Most income-based investors use a strategy involving purchasing shares on or before the company's ex-dividend date. On the ex-dividend date, the person who owns the security will be awarded the payment, regardless of who currently holds the stock. After the ex-date has been declared, the stock will usually drop in price by the amount of the expected dividend. That said I wanted to not only consider these two companies from an ex-dividend perspective, but demonstrate how both companies also outpace their competition in terms of returns on assets and equity.
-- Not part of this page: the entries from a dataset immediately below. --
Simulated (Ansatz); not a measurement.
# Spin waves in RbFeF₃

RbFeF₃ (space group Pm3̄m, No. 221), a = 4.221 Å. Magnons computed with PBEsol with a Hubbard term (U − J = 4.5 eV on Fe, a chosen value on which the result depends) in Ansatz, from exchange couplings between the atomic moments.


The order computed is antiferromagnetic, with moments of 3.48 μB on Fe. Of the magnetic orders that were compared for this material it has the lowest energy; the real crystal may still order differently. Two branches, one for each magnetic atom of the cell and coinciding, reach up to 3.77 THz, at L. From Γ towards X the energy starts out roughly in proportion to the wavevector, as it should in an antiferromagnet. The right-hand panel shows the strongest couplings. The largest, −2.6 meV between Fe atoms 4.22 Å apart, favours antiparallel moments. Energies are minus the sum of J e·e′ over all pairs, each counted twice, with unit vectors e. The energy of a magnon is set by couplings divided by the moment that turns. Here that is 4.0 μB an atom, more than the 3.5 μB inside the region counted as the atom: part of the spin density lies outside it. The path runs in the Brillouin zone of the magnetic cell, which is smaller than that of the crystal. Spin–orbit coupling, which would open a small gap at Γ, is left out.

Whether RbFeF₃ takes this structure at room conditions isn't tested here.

Family Dollar Stores (FDO), which closed trading on Tuesday at $63.07/share, will be going ex-dividend at the close of trading on Wednesday, September 12th. The Matthews, North Carolina-based firm, which currently yields 1.30% ($0.84), operates a chain of self-service retail discount stores primarily for low and middle income consumers in the United States. The company offers consumables, including household chemicals, paper products, food products, health and beauty aids, hardware and automotive supplies, and pet food and supplies; and home products comprising domestics, which include blankets, sheets, and towels, as well as house wares, giftware products, and home decor products. It also provides apparel products accessories, which consist of men's and women's clothing products, boys and girls clothing products, infants clothing products, shoes, and fashion accessories; and seasonal and electronics products, such as toys, stationery and school supplies, seasonal goods, and personal electronics, including pre-paid cellular phones and services.
In terms of FDO, there is one primary catalyst that potential income investors should find attractive and that is the company's returns on assets and equity when compared to some of its direct industry competitors. In the last 12 months, FDO has demonstrated a return on assets of 13.69% and a return on equity of 33.76%, whereas Dollar General (DG) has only managed to demonstrate a return on assets of 10.13% and a return on equity of 19.41%. It should be noted that FDO's return on assets outpaces DG's by a margin of 1.35 to 1, and also outpace DG's return on equity by a margin of 1.73 to 1.
GNC Holding Corp. (GNC), which closed trading on Tuesday at $40.11/share, will be going ex-dividend at the close of trading on Wednesday, September 12th. The Pittsburgh, Pennsylvania-based firm, operates as a specialty retailer of health and wellness products. Its products include vitamins, minerals, and herbal supplement products, as well as sports nutrition and diet products. The company sells its products under its GNC proprietary brands, including Mega Men, Ultra Mega, GNC Total Lean, Pro Performance, and Pro Performance AMP, as well as under third-party brands. As of December 31, 2011, it had approximately 7,600 locations, including approximately 5,900 retail locations in the United States comprising of 924 franchises and 2,125 Rite Aid franchise store-within-a-store locations; and franchise operations in 53 countries. GNC Holdings, Inc. sells its products through company-owned domestic retail stores, domestic and international franchise activities, third-party contract manufacturing, e-commerce, and corporate partnerships.
In terms of GNC, there is one primary catalyst that potential income investors should find attractive and that is the company's returns on assets and equity when compared to some of its direct industry competitors. In the last 12 months, GNC has demonstrated a return on assets of 9.71% and a return on equity of 21.85%, whereas CVS Caremark (CVS) has only managed to demonstrate a return on assets of 6.34% and a return on equity of 9.73%. It should be noted that GNC's return on assets outpaces that of CVS by a margin of 1.53 to 1, and also outpace DG's return on equity by a margin of 2.24 to 1.
Potential investors looking to establish a position in FDO or GNC should do so with a small to moderate position and add to that position as dividend announcements approach. Although the primary attraction comes in the form of dividend yield for both companies, one of the more important secondary catalysts to consider will be monthly same store sales and how they compare to both previous months and the same month in previous years.